SMASHED windows, broken doors, and rising damp are among the string of complaints made by angry residents who say their rundown council flats have been neglected for years.

Tenants of four blocks of council flats, in Church Parade, Canvey, are fed up with the poor condition of the buildings and the lack of maintenance work being carried out, despite numerous appeals to the coun-cil for something to be done.

In some cases, residents have carried out their own makeshift repairs, placing wooden boards over broken front doors, and taping over shattered windows.

It comes as the council revealed it had spent £200,000 less than it had budgeted for on housing maintenance last year.

Maxine Buckingham, 48, who has lived in the flats for 20 years, said: “The conditions here are absolutely terrible, “I feel like I am living in a slum. At one point the weeds were 8ft high before the council did anything, and that was way back in June.
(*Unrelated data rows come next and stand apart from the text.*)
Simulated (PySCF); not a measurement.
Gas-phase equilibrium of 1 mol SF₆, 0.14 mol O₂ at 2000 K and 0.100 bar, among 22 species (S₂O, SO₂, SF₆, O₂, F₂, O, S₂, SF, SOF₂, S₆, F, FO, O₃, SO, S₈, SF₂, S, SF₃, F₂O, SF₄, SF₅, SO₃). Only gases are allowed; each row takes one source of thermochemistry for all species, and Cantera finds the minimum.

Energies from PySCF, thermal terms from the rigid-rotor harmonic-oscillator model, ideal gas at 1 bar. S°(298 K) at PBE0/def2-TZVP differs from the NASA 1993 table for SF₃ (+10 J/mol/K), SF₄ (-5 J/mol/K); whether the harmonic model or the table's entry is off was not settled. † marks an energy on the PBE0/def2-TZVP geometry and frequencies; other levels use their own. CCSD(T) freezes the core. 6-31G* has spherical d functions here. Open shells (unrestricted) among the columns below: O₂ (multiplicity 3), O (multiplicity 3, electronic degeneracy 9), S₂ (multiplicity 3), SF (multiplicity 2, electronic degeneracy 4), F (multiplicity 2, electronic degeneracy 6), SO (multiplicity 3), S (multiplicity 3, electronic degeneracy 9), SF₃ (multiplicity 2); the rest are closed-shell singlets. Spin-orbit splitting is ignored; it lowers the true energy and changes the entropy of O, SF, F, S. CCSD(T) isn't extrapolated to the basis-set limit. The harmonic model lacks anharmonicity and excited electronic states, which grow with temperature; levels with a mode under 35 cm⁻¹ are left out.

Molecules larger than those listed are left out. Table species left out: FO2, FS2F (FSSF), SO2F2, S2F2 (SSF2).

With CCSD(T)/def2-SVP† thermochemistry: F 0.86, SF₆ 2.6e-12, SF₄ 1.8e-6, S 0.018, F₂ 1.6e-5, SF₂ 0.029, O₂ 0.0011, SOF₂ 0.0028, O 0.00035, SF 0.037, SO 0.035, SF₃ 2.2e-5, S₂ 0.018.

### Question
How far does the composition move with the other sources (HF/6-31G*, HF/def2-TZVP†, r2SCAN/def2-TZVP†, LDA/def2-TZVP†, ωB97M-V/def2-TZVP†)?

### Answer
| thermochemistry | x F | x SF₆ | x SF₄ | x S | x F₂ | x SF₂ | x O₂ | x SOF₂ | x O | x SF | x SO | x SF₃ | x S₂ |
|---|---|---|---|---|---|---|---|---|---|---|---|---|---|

“Although the inside of my flat is nice, I do not want people to come and see where I live. It is filthy.”

Residents claim that over the summer, the flats were overrun by earwigs because of the dampness of the walls.

Sophie Chowdhury, 31, said: “Throughout the whole summer we had earwigs crawling through our windows. If the council maintained the outside of the building, this would not happen.

“The council recently paid a company to come and sort out the satellite dishes, but when it comes to someone coming round to do basic regular maintenance, they do not want to know.”

Canvey Island independent councillor Dave Blackwell, said: “The council has a duty of care to residents, and the fact that there was an underspend last year and these flats have been deteriorating is terrible.

“Tenants start to think they are being treated as second class citizens. The council officers would not want to live like this themselves.”

In early 2008 council residents on Canvey voted overwhelmingly against council properties being taken over by housing association Swan Housing.

Mr Blackwell said: “I have had so many residents tell me they feel like they are being punished through lack of maintenance for voting against the housing association.”

Castle Point Council will be conducting a maintenance check on all council housing, but it is not expected to be completed until March 2012.

Jeffrey Stanley, deputy leader of Castle Point Council and councillor responsible for finance, said: “The law says the council cannot put its own money into maintaining homes, it has to come from the money acquired from tenants.

“We have a scheduled repair programme for planned repairs and a large pot of money for emergencies. From what we can see, money is not the problem.

“The standard of our homes in the majority of Castle Point is decent. The number of homes in a decent condition in Castle Point is one of the highest in the county. Our homes are generally not in a bad state of repair, but we hope we can get things fixed as soon as we can.”